Kenneth Eugene Smith

At 8:25 p.m. on Thursday, Alabama became the first state in the U.S. to execute an individual using nitrogen hypoxia. This event marks a major milestone for a state run by a Republican supermajority that prides itself on pro-life and Christian values.

Kenneth Eugene Smith was executed by Alabama via nitrogen hypoxia for his role in the murder-for-hire plot of Elizabeth Sennett, which occurred in 1988.

Smith was never condemned to a fate of death by a jury of his peers, yet he was still executed by Alabama. The jury sentenced Smith to life in prison on an 11-1 vote, but a judge overrode the jury’s decision and sentenced Smith to death. In 2017, Alabama ended the practice of judicial override, yet Smith was still executed over a practice now deemed unnecessary.

Alabama previously attempted to execute Smith using lethal injection in November 2022 but botched it. However, they succeeded on Thursday after implementing the use of nitrogen hypoxia, which the state claims is humane.

Kim Chandler, a journalist with the Associated Press, detailed what she witnessed as the execution unfolded.

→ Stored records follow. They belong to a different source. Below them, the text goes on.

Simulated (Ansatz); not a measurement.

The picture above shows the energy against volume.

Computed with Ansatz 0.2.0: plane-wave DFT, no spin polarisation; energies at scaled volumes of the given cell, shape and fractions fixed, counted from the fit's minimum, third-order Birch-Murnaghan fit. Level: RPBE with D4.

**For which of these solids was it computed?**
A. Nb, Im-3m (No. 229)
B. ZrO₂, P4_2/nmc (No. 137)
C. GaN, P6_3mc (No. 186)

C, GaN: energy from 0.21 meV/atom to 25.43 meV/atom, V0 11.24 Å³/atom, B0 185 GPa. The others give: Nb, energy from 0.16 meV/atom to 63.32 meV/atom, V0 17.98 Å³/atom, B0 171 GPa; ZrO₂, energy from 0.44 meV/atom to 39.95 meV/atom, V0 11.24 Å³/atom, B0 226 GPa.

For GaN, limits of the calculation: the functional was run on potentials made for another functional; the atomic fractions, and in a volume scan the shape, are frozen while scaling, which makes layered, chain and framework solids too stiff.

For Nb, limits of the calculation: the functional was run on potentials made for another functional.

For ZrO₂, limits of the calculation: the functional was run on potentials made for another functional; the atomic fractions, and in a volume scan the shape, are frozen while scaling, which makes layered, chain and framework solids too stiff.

“The execution took about 22 minutes from the time between the opening and closing of the curtains to the viewing room,” Chandler wrote. “Smith appeared to remain conscious for several minutes. For at least two minutes, he appeared to shake and writhe on the gurney, sometimes pulling against the restraints. That was followed by several minutes of heavy breathing until breathing was no longer perceptible.”

Chandler also mentioned that Smith provided a final statement, saying: “Tonight Alabama causes humanity to take a step backward. … I’m leaving with love, peace, and light.”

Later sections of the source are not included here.